Amazon Web Services Inc. is making its platform more attractive for companies adopting artificial intelligence.
The cloud giant today announced the general availability of the G4 instance family, which consists of six virtual machines optimized for machine learning workloads. They succeed the G3 series that AWS introduced back in 2017. The performance difference is considerable: the new instances run ResNet-50, a popular image recognition model, up to twice as fast.
Under the hood, the G4 instances use Nvidia Corp.’s Tesla T4 graphics card. The chip packs nearly 3,000 processing cores, including 320 so-called Tensor Cores engineered for the sole purpose of helping AI models crunch data faster.
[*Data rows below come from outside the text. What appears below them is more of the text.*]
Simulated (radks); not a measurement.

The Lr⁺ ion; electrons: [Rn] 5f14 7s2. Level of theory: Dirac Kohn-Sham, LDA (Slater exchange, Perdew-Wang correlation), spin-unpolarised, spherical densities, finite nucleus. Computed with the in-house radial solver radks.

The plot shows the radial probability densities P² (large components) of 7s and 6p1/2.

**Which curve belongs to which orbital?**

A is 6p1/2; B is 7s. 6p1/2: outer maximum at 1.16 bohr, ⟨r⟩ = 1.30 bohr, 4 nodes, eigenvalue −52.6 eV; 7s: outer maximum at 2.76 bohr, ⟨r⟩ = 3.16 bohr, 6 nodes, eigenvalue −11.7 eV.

Five of the six virtual machines in the G4 family come with a single T4 card per instance. The sixth, known as the g4dn.12xlarge, lives up to its name by providing no fewer than four chips plus 192 gigabits of memory to go along. The Nvidia silicon is supported by Intel Corp. central processing units that handle general computing tasks to free up computing power for the AI software running on top.
Besides machine learning, the new instances also lend themselves to graphically-intensive workloads such as video rendering. That’s partially the result of the underlying T4 chips’ multipurpose architecture. In addition to the 320 Tensor Cores, the graphics card features 40 RT Cores, which take over the resource-intensive task of generating light and shadow effects to speed up visual processing.
“The T4 GPUs are ideal for machine learning inferencing, computer vision, video processing, and real-time speech & natural language processing,” AWS chief evangelist Jeff Barr detailed in a blog post.
The instances are currently available in eight of AWS’ 22 global data center clusters. Further down the road, the provider plans to expand support to more regions as well as add a supersized seventh instance with eight T4 graphics cards, 93 CPU processing cores and 384 gigabits of memory.
Companies in need of even more computing power can turn to AWS’ P3 instance series. The largest virtual machine in the lineup comes with eight Nvidia Tesla V100 data center chips that each pack more than 5,700 processing cores, of which 640 are Tensor Cores.